During much of the 1800s, tsars moved back and forth between reform and repression. In mid-century, the tsar Alexander II moved toward reform, but his death at the hands of an assassin led to a return to repression.
Alexander II came to the throne during the Crimean War. The war had broken out after Russia tried to seize Ottoman lands along the Danube River. Britain, France, and Sardinia stepped in to help the Ottomans by sending armies into the Russian Crimea, a peninsula that juts into the Black Sea.
The war, which ended in a Russian defeat, revealed the country's backwardness. Russia had only a few miles of railroads, and the military bureaucracy was hopelessly inefficient.
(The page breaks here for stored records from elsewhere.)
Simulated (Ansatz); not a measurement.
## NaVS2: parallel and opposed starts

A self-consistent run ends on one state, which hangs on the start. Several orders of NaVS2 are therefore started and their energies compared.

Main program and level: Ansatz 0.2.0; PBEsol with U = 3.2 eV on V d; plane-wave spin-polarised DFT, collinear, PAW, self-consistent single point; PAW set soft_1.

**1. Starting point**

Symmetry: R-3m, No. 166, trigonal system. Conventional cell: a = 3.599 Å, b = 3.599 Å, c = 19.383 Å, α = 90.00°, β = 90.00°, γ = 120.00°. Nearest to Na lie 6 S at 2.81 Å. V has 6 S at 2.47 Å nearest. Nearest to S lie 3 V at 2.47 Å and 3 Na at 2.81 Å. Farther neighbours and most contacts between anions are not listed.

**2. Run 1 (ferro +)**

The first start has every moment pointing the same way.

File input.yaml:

Russia's defeat in the Crimean War triggered widespread calls for change. Russian liberals demanded changes, and students demonstrated, seeking reform. Pressed from all sides, Alexander II finally agreed to reforms. In 1861, he issued a royal decree that required emancipation, or freeing, of the serfs.
Freedom brought problems. Former serfs had to buy the land they had worked, but many were too poor to do so. Also, the lands allotted to peasants were often too small to farm efficiently or to support a family. Peasants remained poor, and discontent festered.
Still, emancipation was a turning point. Many peasants moved to the cities, taking jobs in factories and building Russian industries. Equally important, freeing the serfs boosted the drive for further reform.
Along with emancipation, Alexander II set up a system of local government. Elected assemblies, called zemstvos, were made responsible for matters such as road repair, schools, and agriculture. Through this system, Russians gained some experience of self-government at the local level.
The tsar also introduced legal reforms such as trial by jury. He eased censorship and tried to reform the military. A soldier's term of service was reduced from 25 years to 15, and brutal discipline was limited. Alexander also encouraged the growth of industry in Russia.
Alexander's reforms failed to satisfy many Russians. Peasants had freedom but not land. Liberals wanted a constitution and an elected legislature. Radicals, who had adopted socialist ideas from the West, demanded even more revolutionary changes. The tsar, meanwhile, moved away from reform and toward repression.
The 1881 assassination of Alexander II prompted further repression by his son and successor, Alexander III.
In the 1870s, some socialists went to live and work among peasants, preaching reform and revolution. They had little success. The peasants scarcely understood them and sometimes turned them over to the police.
The failure of this movement, combined with renewed government repression, sparked anger among radicals, leading some to embrace violence. On March 13, 1881, terrorists assassinated Alexander II.
Alexander III responded to his father's assassination by returning to repression. To wipe out liberals and revolutionaries, he increased the power of the secret police, restored strict censorship, and exiled critics to Siberia.
The tsar also launched a program of Russification aimed at suppressing the cultures of non-Russian peoples within the empire. Alexander insisted on one language, Russian, and one church, the Russian Orthodox Church. Poles, Ukrainians, Finns, Armenians, Muslims, Jews, and many others suffered persecution.
Russia had acquired a large Jewish population when it carved up Poland and expanded into Ukraine. Under Alexander III, the persecution of Russia's Jewish population increased.